You are viewing a plain text version of this content. The canonical link for it is here.

Posted to user@flink.apache.org by Reo Lei <le...@gmail.com> on 2019/11/25 16:36:34 UTC

How to recover state from savepoint on embedded mode?

Hi,
I have a job need running on embedded mode, but need to init some rule data
from a database before start. So I used the State Processor API to
construct my state data and save it to the local disk. When I want to used
this savepoint to recover my job, I found resume a job from a savepoint
need to use the command `bin/flink run -s :savepointPath [:runArgs]` to
submit a job to flink cluster. That is mean the job is run on remote mode,
not embedded mode.

And I was wondering why I can't resume a job from a savepoint on embedded
mode. If that is possible, what should I do?
BTW, if we can not  resume a job from a savepoint on embedded mode, how to
know the savepoint is constructed correctly in develop environment and use
idea to debug it?

BR,
Reo

Re: How to recover state from savepoint on embedded mode?

Posted by Biao Liu <mm...@gmail.com>.

Hi Reo,

Maybe we could find another way.

> why I am not use the standalnoe mode to run the job is because the
running env haven't zookeeper, and would not install the zookeeper. So I
need to depend on the embedded mode to run my job.

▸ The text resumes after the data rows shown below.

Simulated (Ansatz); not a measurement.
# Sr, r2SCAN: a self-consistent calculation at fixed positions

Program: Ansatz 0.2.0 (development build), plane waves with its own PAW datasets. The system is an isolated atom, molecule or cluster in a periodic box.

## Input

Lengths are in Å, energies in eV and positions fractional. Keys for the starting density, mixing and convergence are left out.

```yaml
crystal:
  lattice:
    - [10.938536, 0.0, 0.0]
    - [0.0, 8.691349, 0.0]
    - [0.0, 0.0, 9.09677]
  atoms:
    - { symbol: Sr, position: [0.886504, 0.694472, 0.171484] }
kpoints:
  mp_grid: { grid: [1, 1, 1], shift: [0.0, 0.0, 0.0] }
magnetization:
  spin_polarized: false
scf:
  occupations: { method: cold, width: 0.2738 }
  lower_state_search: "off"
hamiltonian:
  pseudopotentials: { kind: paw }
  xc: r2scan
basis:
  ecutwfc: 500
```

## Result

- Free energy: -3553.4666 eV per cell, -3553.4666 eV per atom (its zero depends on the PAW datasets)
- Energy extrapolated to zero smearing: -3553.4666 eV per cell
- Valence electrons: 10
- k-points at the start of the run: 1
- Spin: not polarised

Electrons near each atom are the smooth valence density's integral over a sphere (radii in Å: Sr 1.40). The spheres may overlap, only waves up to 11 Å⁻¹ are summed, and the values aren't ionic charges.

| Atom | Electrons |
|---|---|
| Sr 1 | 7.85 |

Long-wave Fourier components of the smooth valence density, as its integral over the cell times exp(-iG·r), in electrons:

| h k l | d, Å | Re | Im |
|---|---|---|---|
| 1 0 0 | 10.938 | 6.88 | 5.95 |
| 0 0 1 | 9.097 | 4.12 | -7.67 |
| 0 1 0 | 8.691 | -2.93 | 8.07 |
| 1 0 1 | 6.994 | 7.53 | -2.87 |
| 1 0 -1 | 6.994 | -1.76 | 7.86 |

You could set up a standalone cluster without zookeeper.
Do not set "high-availability" in flink-conf.yaml or set it to "NONE". And
provide the "jobmanager.rpc.address" and "jobmanager.rpc.port" in
flink-conf.yaml at the same time.
In this way, you could build a standalone cluster, see more details in [1].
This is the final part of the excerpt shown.